A Monetary Judgment You Cannot Collect On
By Jedidiah McKeehan
“That judgment is not worth the paper it’s written on!” There are certain phrases that all lawyers know and have ready to spout out if the situation is right, and this is one of them.
What does this phrase mean? Let me give you an example. You are a landlord and you rent out an apartment to someone. After a few months, they stop paying rent and you file an eviction to have them removed from the property and for the back rent they owe you.
You go to court and the tenant does not even show up for court. The judge awards you the property and whatever amount you say the tenant owes. Hurray! You have won!
Now what though? You have no idea where that tenant lives, you call the place he was employed previously and now he does not work there, and you do not know at what bank he has a bank account (if he has one at all). So while you have a judgment against the tenant for X dollars, you have no way to actually collect the money you are owed. And thus the phrase was born that started this article.
I understand that it is completely galling to walk away from collecting money that someone owes you, but it is generally not worth the time and effort to try to pursue something.
Can you do a bank levy? Sure. You have to pay money to levy the funds in a bank account. This assumes you know where they bank and they may have all of $13.00 in their account. And it is a one-time thing. You have to pay for each bank levy you attempt.

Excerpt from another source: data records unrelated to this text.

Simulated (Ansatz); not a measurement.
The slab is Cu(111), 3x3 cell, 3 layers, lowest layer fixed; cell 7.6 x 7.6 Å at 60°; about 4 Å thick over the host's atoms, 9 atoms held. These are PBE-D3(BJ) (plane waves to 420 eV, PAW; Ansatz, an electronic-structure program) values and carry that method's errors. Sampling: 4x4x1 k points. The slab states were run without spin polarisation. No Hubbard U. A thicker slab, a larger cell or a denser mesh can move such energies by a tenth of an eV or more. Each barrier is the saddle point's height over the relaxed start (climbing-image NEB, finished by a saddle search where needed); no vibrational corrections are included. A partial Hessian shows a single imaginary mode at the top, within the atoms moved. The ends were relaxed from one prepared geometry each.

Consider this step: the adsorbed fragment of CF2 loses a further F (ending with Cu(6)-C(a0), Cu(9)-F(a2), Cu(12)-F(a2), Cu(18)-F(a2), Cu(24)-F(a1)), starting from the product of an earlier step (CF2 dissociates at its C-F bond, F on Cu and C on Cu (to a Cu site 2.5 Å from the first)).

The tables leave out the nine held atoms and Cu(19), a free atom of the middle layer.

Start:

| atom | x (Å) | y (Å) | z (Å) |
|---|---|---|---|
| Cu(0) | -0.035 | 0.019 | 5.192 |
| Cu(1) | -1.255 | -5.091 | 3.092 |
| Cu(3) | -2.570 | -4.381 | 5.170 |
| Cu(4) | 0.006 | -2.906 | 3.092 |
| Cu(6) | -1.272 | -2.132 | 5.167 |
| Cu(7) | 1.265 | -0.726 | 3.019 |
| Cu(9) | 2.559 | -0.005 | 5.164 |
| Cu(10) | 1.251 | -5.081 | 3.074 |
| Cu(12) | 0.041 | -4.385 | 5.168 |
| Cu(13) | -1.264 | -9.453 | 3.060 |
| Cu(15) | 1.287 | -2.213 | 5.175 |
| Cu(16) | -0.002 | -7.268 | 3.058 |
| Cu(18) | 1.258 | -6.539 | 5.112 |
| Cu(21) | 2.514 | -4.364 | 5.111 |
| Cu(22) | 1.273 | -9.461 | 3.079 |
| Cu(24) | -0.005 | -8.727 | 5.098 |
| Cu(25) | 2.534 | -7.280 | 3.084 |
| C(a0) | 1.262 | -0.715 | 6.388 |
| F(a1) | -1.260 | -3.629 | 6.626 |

Can you garnish their wages? Possible. But you have to know where they work first.
Can you seize a vehicle or asset they own? It is possible, after a hearing, having the ability to get that item, then have it sold, and then they may still owe you money.
Can you record the judgment at the register of deeds? Sure, but most people who do not pay their bills do not own property.
Keep in mind, all of these collection endeavors cost money to pursue. Is it worth it? Only you can decide that, but many times the answer is a definitive “no.”
Jedidiah McKeehan is an attorney practicing in Knox County and surrounding counties. He works in many areas, including family law, criminal, and personal injury. Visit attorney-knoxville.com for more information about this legal issue and other legal issues.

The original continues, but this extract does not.